So, the nice person brought us carrots. And tomatoes. And celery stalks. And celery root. And, I had to do some work over the weekend. So I recalled my very favorite culinary study aid.

Lentil soup.

Yes, it’s not a mistake. I work well with lentil soup. I don’t drink coffee – not any more – and while I am an obsessive consumer of herbal teas of all sorts, lentil soup is one of my foods of choice for times when I have to work. This is mostly due to nostalgia.

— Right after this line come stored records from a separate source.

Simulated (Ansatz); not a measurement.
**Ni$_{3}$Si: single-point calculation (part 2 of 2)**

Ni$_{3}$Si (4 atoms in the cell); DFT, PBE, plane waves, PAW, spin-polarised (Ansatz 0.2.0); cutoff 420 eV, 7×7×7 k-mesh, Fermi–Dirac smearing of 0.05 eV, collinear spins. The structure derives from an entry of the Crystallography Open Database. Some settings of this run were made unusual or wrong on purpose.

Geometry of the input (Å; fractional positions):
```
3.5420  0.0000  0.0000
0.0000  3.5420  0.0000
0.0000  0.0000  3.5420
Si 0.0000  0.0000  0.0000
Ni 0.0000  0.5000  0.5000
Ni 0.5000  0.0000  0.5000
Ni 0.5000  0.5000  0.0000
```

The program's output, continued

When I was a student in Jerusalem – living next door to the mythological Frida – my life was full of study-related stress. The well-known method of filling myself with black Turkish coffee would leave me jittery, irritable and, well, quite tired once the effect wore off. In addition, we were all encouraged to work in groups on our assignments. A typical assignment, in law school, would be a story, about half-a-page long, resembling a soap opera or a nonsense stand-up comedy, starring demented people with funny names like Mr. Mean and Mr. Belligerent, who incur the most improbable mishaps and complications in their personal and professional lives. We were expected to solve the mess and say who would win the case, and who would argue what. Some of us were quite good at this, and others found it difficult to dig all the important points out of the story. Me, I was often so fascinated with the crazy plot that I found it hard to focus on the legal issues it included; my mind would run wild, thinking about those people and why their lives had gone awry.

The solution to this problem was to invite my three or four favorite pals from school to my 1970s apartment and work on the assignment together, figuring that four brains were better than one. And it was Jerusalem in the winter, and folks would ride two buses to get to the fun-but-slummy neighborhood where I lived, and they would be cold, and wet. So I would feed them soup.

I had several lentil soup recipes, and they all served me well; this one, I think, is a combination of two different recipes. Naturally, this works really well with many sorts of vegetables one might have in one’s house, and it becomes even better after a day or two. Give it a try; it’s really good stuff. And who knows, perhaps if we fed it to Mr. Mean and Mr. Belligerent, they’d stop arguing, cancel the lawsuit, and we could all sleep in peace.

Magical Study Aid Lentil Soup

Olive oil
5-6 Garlic Cloves
1 large yellow onion
3 tomatoes
3-4 carrots
2 cups of black/green lentils
3 celery stalks, preferrably with the leaves
2 tbsp cumin
1 tbsp curcum (Middle Eastern yellow spice – optional)
a handful of coarsely chopped parsley
water, or vegetable broth
grated good quality goat cheese (optional)

You could soak the lentils beforehand, and it is preferrable, but not essential. If you decide to do it, simply place them in a bowl with water; they’ll swell up. Discard the water.
Start with a large soup pot. Heat it over the stove a bit, then pour some olive oil in. When the oil is hot and nearly smoking, chop in garlic cloves and onions, and add cumin, curcum and some of the parsley. Stir until the vegetables are golden and the onions begin to brown.
Then, add the lentils, and chop in the tomatoes, carrots and celery stalks. stir in a bit and mix with the garlic, onion and spices. After everything seems mixed and warmed up, add water or broth to cover. Bring to a boil, then put the lid on and cook for another, say, forty minutes, or until the lentils are very tender. If you make this recipe with red lentils, they’ll all dissolve and become puree by now, but black and green lentils tend to retain their shape even when they are tender. Sprinkle the remaining parsley and, if you so wish, the goat cheese, and serve in deep bowls or in large mugs.

There’s an interesting twist to this soup. If it’s made with less water, you basically end up with a lentil dish which can be served, cold, as a salad. Also yummy, but I find that, to serve this cold, you need to slightly inrease the amount of each spice.